As part of our You & Julia series, we recently visited Deuxave, Boston’s modern French restaurant, where Chef and Owner Chris Coombs and Executive Chef Adrienne Wright gave us a behind-the-scenes taste of their take on Julia Child’s French Onion Soup. We talked with the chefs about their passion for cooking and Julia’s legacy as a trailblazer.

On how they developed their passion for cooking:

Adrienne: I really got my love of cooking from my grandfather, who I grew up with in the same house. He would watch Julia Child's cooking show on PBS, and later on that week, we would have french onion soup for dinner, or we would have whatever she was making. Like Julia, he was very interested in the classics and experimenting, which was where it all started for me.

Chris: Cooking's actually all I've ever done. I was very fortunate to start washing dishes in a neighbor's seafood restaurant up on the North Shore of Massachusetts at about the age of 11 or 12 years old. And I just fell in love with the energy, the craziness, the people, and I just love delicious food, so it's all that I've ever done my whole life.

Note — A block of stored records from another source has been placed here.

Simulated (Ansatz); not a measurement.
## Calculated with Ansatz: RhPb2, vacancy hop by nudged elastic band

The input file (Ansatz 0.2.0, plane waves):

Chefs Chris and Adrienne show off their french onion soup.
Chefs Chris and Adrienne show off their french onion soup.

On Julia Child’s influence:

Chris: My favorite thing about Julia Child was that she was a trailblazer. When you think about the timing and the macro-environment, she really paved the way for chefs like myself today to have the opportunity to sit here and share my story and share my vision for food.

Adrienne: And even as those TV chefs really grew in numbers, Julia Child was the only female for so long on that wide-scale, national level. She really was a trailblazer.

A white bowl of french onion soup with cheese dripping down the side
Meghan Smith

On why Julia still resonates in our food culture:

Chris: The fact that she was able to reach so many different people on so many levels is really what made her special — that she could captivate anyone with her energy, with her passion, and also with her food.

Adrienne: I also think about her advocacy for having fun while you cook. I think that was really missing from the food culture in America at that time — the idea that this doesn't have to be a daily drudgery of "what are we having for dinner?" She came out and said, "You can try new things. You can experiment. You can have fun, be creative, drink while you cook."

She advocated making cooking an experience instead of a chore. And I think that is something that still really resonates in our food culture. Plus, I love this Julia quote: "This is my invariable advice to people: Learn how to cook. Try new recipes, learn from your mistakes, be fearless, and above all, have fun."